Tag Archives: Corgi

Rise of the boy child

So I’m in the office doing what I do best and get paid to do, research for dank memes and share them with my loyal followers. I have to say that this has to be one of the most difficult tasks. Keeping the masses fed and satisfied is not a mean feat. Back to the backbone of the story, which has nothing to do with the dank memes I share. It’s absolutely true though, I share memes like a generator.

Well, I was deep into my research and this lady walked in fuming. Under ordinary circumstances I wouldn’t even be concerned and would be bumping to bad and boujee while exploring the deep dark web. But this wasn’t any normal situation. Have you ever seen a corgi? Let me explain what kind of breed this is. It’s one of those tiny dogs that may or may not be cute but have this really fluffy behinds.

So this lady is pretty compact. She’s very short, with an ok face. There’s really nothing to write home about it because she looks sad even when smiling. It’s like she sees the disappointment you bring even before you do. You can however, write an equestrian on her booty. She has a massive booty and not those one that fluctuate depending on the dressing. It’s one of those all-weather butts.

It jiggles in yoga pants, dresses and jeans. I’m not kidding you. It has no respect for attires. None whatsoever! So she strut in all red into the CFOs office. Let me tell you about our CFO. You don’t just waltz into her office unless you’re psyched up, backed up with facts or just like starting shit. So I knew something was cooking but I’m like Kermit, it’s never any of my business.

A few moments later, my front desk mates followed suit and came out after deliberations I didn’t concern myself with. The day ended pretty well and I couldn’t complain about much except for the fact that there was a shortage in memes.

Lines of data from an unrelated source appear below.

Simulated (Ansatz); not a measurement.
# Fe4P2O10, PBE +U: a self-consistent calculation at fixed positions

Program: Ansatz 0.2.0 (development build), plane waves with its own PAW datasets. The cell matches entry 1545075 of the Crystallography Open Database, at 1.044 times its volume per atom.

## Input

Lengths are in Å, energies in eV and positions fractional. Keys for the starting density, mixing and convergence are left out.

The next day is when things really heated up. Thuon or as we now call him, Chumbe Nyiri was summoned to the CFOs office. Next thing I know he cancelled lunch, which he was to buy by the way and just walked out with the company mediator, lawyer and part-time IT guy. One thing is that I’ve done is that I have made a few friends so my immediate front desk mate, who is loyal decided to let me in what was about to go down. (You need to have used your Kevin Hart voice there)

Chumbe Nyiri was headed to Central Police station. What I didn’t know was that the previous day Corgi had come to report the cockerels of all cocks to the HR for gross misconduct. You see, Chumbe likes life and as he has proven time and time again, we are visitors on earth and need to use every resources accordingly. He subscribes to esurio ergo manducare.

So he had gone out with another fine one and photographic evidence was shared on social. Corgi did not take kindly to this as she had vested interests and had assumed she was second in line. I forgot to mention Chumbe plucks a few feathers where he earns his daily seed. Corgi had taken offence in that she was skipped in line despite just being under the beak of the cock of cocks.

What did she decide to do? Report the man to the police for harassment. He had not shown any interest in her and she could not believe a sane Chumbe would turn a blind eye to a plate full of seeds. Upon reaching the station, they first had to establish what the main cause of concern was.

At first it was reported that he had called her unprintable names. Names you only buy for immediate pleasure and forget until the next encounter. But could this really be the Chumbe we know? Well, it could be but it wasn’t. The story later morphed into a case of gross ignorance. She felt ignored and snubbed by the man she had her eyes on.

The most appropriate cause of action was to report him and ensure he never turns down another female groin in his life. What kind of man turns down sexual advances? Is he even normal? I have to file a case against him because he has gone against nature! The case was eventually sorted out because Chumbe smiled at the female cop and explained that he had a long itinerary but he could fix her somewhere in between for rubbishing this absurd claims.

Chumbe Nyiri walked back into the office a hero. He had won the fight against forceful courting. He was now a hero and gave the young an opportunity to stand for their rights. The boy child had finally risen from the ashes and was triumphant. Now I just have to say hi to other ladies in the office smiling and bite lemons when greeting Corgi and when she shows interest I will slip up and that would be an unintentional assist from Chumbe.